Updated 10:45 PM EDT: ESPN New York’s Wallace Matthews has the moving parts of the Jeffrey Loria/Randy Levine conversations that kicked off the trade talk between the Marlins and Yankees about Alex Rodriguez.

According to the source, Loria said in his conversation about A-Rod with Levine, “Alex is Mr. Miami; it would be great if he played here for us.”

To which Levine is said to have replied, “You can have him.”

Included in there is the bombshell detail that explains the unfortunate Brian Cashman’s denial this afternoon. He might be the Senior Vice President/General Manager of the Yankees, but he doesn’t make all the deals and some of them they don’t even give him a much of a heads-up on.

Updated 4:04 PM EDT: Yankees’ Senior Vice President Brian Cashman has denied to MLB.Com’s Yankees’ beat reporter Bryan Hoch that there have been any A-Rod trade talks with the Marlins.

 

Cash – whom I like – is, say, incorrect.

I’d also like to point out that the last time Brian Cashman denied something involving me, it was to tell me and a crowd of reporters that my tweet showing Rodriguez receiving post-pitch detail signals from the stands on Opening Day in 2011 was not an issue for the ballclub and the team was just fine with me and had no problem and everything was just fine. 

Three months later they threw me out as Bob Wolff’s assistant at the P.A. microphone for Old Timers’ Day and leaked it to The New York Post.

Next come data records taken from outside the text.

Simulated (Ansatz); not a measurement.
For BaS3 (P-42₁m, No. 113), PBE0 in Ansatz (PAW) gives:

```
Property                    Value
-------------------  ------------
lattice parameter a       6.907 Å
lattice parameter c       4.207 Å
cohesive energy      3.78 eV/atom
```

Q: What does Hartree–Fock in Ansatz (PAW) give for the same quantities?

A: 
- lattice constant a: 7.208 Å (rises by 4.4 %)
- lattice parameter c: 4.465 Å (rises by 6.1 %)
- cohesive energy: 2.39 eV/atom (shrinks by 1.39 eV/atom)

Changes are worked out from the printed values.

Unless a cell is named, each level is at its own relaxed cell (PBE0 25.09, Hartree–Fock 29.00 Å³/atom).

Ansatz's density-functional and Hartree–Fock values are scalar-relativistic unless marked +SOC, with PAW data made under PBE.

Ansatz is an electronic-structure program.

UPDATE 4:19 PM EDT: I’d also point out that Cashman may not know about any of this – yet. Not two years ago ownership – by his own admission – essentially signed a free agent without telling him. Cashman said the other 29 GMs would have loved to have “their owner force Rafael Soriano down their throat.”

Original Post: 

The New York Yankees have held discussions with the Miami Marlins about a trade involving their third baseman in crisis, Alex Rodriguez.

Sources close to both organizations confirm the Yankees would pay all – or virtually all – of the $114,000,000 Rodriguez is owed in a contract that runs through the rest of this season and the next five. One alternative scenario has also been discussed in which the Yankees would pay less of Rodriguez’s salary, but would obtain the  troubled Marlins’ reliever Heath Bell and pay what remains of the three-year, $27,000,000 deal Bell signed last winter.

None of the sources could give an indication as to how serious the discussions have already gotten, but one of them close to the Marlins’ ownership said he believed the trade made sense for both sides, and would eventually be made in some form.

Not only are the Yankees one loss away from elimination in the American League Championship Series (and as of this writing, one loss away from an ignominious sweep), but in the post-season Rodriguez is just 3-for-23 with twelve strikeouts, has been pinch-hit for twice, and was left out of one of the Division Series games against Baltimore entirely. He last homered on September 14, and has only one extra base-hit and six RBI in the 24 games since that date.

Rodriguez has become a Gordian Knot for the Yankees. As the roster grows old and the farm system is in a fallow period for position players, the Steinbrenner family wants to reduce payroll, not increase it. And while the precise salary numbers are not known, Rodriguez is scheduled to earn approximately $28 million next year, $23 million in 2014, $22 million in 2015, $21 million in 2016, and $20 million in 2017 – when he will be 42 years old. His physical fragility and declining power now make him just slightly less valuable than the average American League third baseman (by one calculation, Rodriguez’s WAR number – “wins above replacement player” – was 2.0, seventeenth best among Major League third basemen, just behind obscure rookie Luis Cruz of the Dodgers).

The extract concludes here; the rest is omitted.